Obscured by the hubbub of rolling news and the cacophony of Twitter, an important anniversary has passed by virtually unnoticed. The Berlin Wall has now been down for longer than it was up. Berlin’s ‘Anti-Fascist Protection Barrier’ (as the Communists used to call it) stood for 28 years and three months, from August 1961 to November 1989. It’s now been down for 28 years and four months. Its fall reunited the two Germanies, and changed the course of history. So, 28 years on, what can Brits learn from German Reunification? What lessons does the Wiedervereinigung hold for us today?
I filed my first report from Berlin in the first year of Reunification. Since then, I’ve returned to eastern Germany more times than I can count. My first visit provided me with conclusive proof (as if any further proof were needed) that state socialism was a truly terrible idea. West Berlin was thriving – East Berlin was a ghost town. Venturing out into the east German countryside, things were even worse: empty shops, derelict factories, nobody about… ‘All power to the Five Year Plan!’ read a faded slogan on an abandoned building. Here was a system so useless, it even made Germans lazy and inept.

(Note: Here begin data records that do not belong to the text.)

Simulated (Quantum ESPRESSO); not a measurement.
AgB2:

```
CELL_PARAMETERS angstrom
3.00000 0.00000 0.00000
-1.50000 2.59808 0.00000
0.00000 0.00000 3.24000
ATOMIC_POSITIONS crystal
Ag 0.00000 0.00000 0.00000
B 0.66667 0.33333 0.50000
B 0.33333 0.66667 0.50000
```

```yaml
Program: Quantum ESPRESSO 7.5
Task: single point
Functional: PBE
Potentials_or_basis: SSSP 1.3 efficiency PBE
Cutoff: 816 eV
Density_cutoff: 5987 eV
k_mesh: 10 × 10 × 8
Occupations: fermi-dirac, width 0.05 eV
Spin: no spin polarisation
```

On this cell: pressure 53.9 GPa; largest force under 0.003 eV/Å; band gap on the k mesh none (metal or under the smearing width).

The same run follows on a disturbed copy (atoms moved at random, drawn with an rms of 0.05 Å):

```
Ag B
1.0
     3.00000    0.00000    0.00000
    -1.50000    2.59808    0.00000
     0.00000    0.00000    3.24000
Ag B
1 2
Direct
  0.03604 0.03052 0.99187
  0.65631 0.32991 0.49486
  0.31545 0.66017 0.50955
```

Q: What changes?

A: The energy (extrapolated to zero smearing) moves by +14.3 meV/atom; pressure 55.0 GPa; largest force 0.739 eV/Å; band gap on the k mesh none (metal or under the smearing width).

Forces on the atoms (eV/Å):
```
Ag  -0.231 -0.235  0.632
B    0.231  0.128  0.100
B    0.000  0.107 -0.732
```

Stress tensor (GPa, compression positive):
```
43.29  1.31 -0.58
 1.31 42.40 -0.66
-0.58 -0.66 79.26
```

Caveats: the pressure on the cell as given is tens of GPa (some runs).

Each time I’ve been back to eastern Germany things have been slightly better, and measuring those early trips against my most recent visits, the difference is immense. Dresden has been beautifully restored, Leipzig is a boom town, and even in the smaller towns the general infrastructure is often far superior to what you tend to find in equivalent conurbations in western Germany. But the biggest change has been the people. When I first ventured into eastern Germany, you could tell whether someone was a Wessi (West German) or an Ossi (East German) from a hundred yards away. It wasn’t just their clothing, or their complexion – it was their overall demeanour. Even from a distance, they looked fearful and downtrodden. Now, for virtually anyone under fifty, it’s impossible to tell Wessis and Ossis apart.
East Germany is still poorer than west Germany, and will probably remain so, but the economic gap is now no greater than the gap between Northern and Southern Italy, or Northern and Southern Spain – not bad for a place where private enterprise used to be virtually illegal. In 1991, when I first went east, east German GDP was below €10k per capita, compared to over €20k in the west. East German GDP is now around €28k per capita. Sure, that’s still way behind west German GDP (about €40k) but east Germans now earn 70 per cent of western salaries. It used to be less than half.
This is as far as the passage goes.